Appellants further contend that the negations pleaded are not sufficiently specific, but we think that contention is without merit, and we are also of the opinion that the indictment is not duplicitous. Cochran v. United States (C.C.A.) 41 F.2d 193; Scheib v. United States (C.C.A.) 14 F.2d 75; Silkworth v. United States (C.C.A.) 10 F.2d 711; Gourdain v. United States (C.C.A.) 154 F. 453.

We think there was no error in overruling appellants' motion for a bill of particulars. The representations relied upon were sufficiently specific. The articles mailed were enclosed in envelopes which were addressed respectively to certain individuals named in the several counts, and the evidence supported those charges. The record does not disclose that appellants were either surprised or prejudiced by the court's refusal to grant a bill of particulars. The matter of granting or refusing such motion, if properly exercised, was within the trial court's discretion, and is not reviewable here. Horowitz v. United States (C.C.A.) 262 F. 48; Savage v. United States (C.C.A.) 270 F. 14; Hyney v. United States (C.C.A.) 44 F.2d 134.

There was evidence admitted as to appellants' representations relative to the Calhoun Beach and Chestnut Street bonds which were not mentioned in the indictment, and upon this ruling appellants predicate error. This evidence was properly received on the question of appellants' intent, and not primarily in support of any specific crime charged in the indictment. Moore v. United States, 150 U.S. 57, 14 S. Ct. 26, 37 L. Ed. 996; Painter v. People, 147 Ill. 444, 35 N.E. 64; People v. Molineux, 168 N.Y. 264, 61 N.E. 286, 62 L.R.A. 193; People v. Harris, 136 N.Y. 423, 33 N.E. 65; State v. Tettaton, 159 Mo. 354, 60 S.W. 743; Wigmore on Evidence, § 302.

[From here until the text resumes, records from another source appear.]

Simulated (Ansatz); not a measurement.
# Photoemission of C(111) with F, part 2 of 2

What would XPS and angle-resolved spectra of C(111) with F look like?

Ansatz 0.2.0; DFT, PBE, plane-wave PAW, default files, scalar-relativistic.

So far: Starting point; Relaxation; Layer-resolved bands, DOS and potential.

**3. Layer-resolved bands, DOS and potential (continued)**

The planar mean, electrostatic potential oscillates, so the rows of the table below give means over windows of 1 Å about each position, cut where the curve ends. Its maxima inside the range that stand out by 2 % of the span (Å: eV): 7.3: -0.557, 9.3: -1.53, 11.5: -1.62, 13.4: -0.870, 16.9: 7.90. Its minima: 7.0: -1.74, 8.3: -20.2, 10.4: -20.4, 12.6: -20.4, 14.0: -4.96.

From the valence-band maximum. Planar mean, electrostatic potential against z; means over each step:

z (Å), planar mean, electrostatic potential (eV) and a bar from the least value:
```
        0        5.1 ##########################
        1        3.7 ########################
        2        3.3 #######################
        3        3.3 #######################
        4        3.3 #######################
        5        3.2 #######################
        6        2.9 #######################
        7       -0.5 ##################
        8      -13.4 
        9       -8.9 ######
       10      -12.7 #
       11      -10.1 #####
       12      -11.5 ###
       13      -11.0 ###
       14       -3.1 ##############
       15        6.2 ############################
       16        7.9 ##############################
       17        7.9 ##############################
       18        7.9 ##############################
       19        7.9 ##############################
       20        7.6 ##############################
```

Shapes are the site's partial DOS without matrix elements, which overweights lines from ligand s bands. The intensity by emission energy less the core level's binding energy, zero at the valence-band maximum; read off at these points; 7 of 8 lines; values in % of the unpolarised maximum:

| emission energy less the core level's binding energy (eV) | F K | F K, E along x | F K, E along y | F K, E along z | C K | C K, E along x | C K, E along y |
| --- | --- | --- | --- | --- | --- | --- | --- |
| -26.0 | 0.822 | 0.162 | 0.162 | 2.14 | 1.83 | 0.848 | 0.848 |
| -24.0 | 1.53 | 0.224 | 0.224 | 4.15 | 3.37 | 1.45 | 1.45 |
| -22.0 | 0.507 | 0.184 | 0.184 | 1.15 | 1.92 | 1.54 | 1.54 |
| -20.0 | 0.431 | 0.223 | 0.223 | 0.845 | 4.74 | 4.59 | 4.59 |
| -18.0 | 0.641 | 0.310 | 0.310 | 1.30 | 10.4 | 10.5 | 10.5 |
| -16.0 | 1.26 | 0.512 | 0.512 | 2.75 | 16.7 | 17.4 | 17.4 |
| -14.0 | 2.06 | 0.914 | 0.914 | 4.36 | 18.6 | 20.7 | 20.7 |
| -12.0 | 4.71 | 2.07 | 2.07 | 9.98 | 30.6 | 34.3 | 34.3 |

Appellants contend that the court, by excluding material issues of ultimate fact from the consideration of the jury, denied them their constitutional right of trial by jury. This contention is based on the following instruction given by the court:

"In fact, I think I may say, and fairly say, that the mailing is conceded. The defendants deny, however, that the mail matter was sent through the United States Post Office in connection with any scheme or device to obtain money or property by means of false representations, pretenses or promises. If the defendants, or some of them, devised the scheme, as charged in the indictment, then such of the defendants as devised the scheme are guilty on all counts."

The specific point made is that the acts of mailing were material facts which should have been submitted to the jury for determination. Of course, mailing was a material fact and raised a material issue, and the court told the jury in its second instruction that the burden was upon the Government to establish guilt beyond a reasonable doubt and that that statement applied to every material issue. He further stated that it was within the court's province to express its conclusions and inferences from the facts, but that it was not the court's intention to do so, and if he had done so or should do so, the jury were not bound by such opinion. The facts are that the mailing in respect to each count was proven, and not only was never denied by appellants, but was even admitted in argument to the jury. Furthermore, no objection was interposed to the instructions by any appellant. There is no merit in this contention.

It is further contended by appellants that the court erred in excluding an audit of the books and appraisal of the assets of H.O. Stone and Company made by an auditor and an appraiser of the Securities Commission of the State of Illinois. These documents were not identified by their respective authors, and so far as the record discloses, the authors were not available for cross-examination, and no one testified as to the accuracy of the documents. Under those circumstances the audit and appraisal were properly excluded as hearsay evidence. United Surety Co. v. Summers, 110 Md. 95, 72 A. 775; Underwood Typewriter Co. v. City of Hartford, 99 Conn. 329, 122 A. 91; Coal Creek Drain. Levee Dist. v. Sanitary Dist., 336 Ill. 11, 167 N.E. 807.

Appellants predicate error on the court's ruling in admitting in evidence appellant Norcott's petition on behalf of H.O. Stone and Company for a refund of income tax for the year 1928. This petition was prepared and filed November 17, 1930, after appellants Needham, Bennett, and Packer had retired from the company. The company's return for that year which was admitted in evidence was made upon a cash receipts and disbursement basis, showing a taxable income of $595,649.98 and a tax of $71,478 which was paid. Norcott's petition was for a refund of that tax, and was made upon an accrual basis and showed a loss for that year of $207,575.34. We think this petition was properly submitted to the jury as bearing upon the financial condition of the company for that year. That fact was in issue as to all appellants, for all were connected with the company during a part or all of that year. The fact that Needham, Bennett and Packer retired before the petition was filed in 1930 would render it no less competent against them. It was the company's statement, verified by Norcott, of its actual financial condition, taken from the books and covering a time when all appellants were members. It was not only competent as an admission against Norcott, but it was admissible in proof of the actual financial condition of the company in 1928. Norcott who made and verified it was in court and was subject to examination as to its correctness by the other appellants if they so desired. This fact is sufficient to distinguish this question from the one raised by the offer in evidence of the audit and appraisal of the Securities Commission of Illinois. The court's ruling in this respect was proper.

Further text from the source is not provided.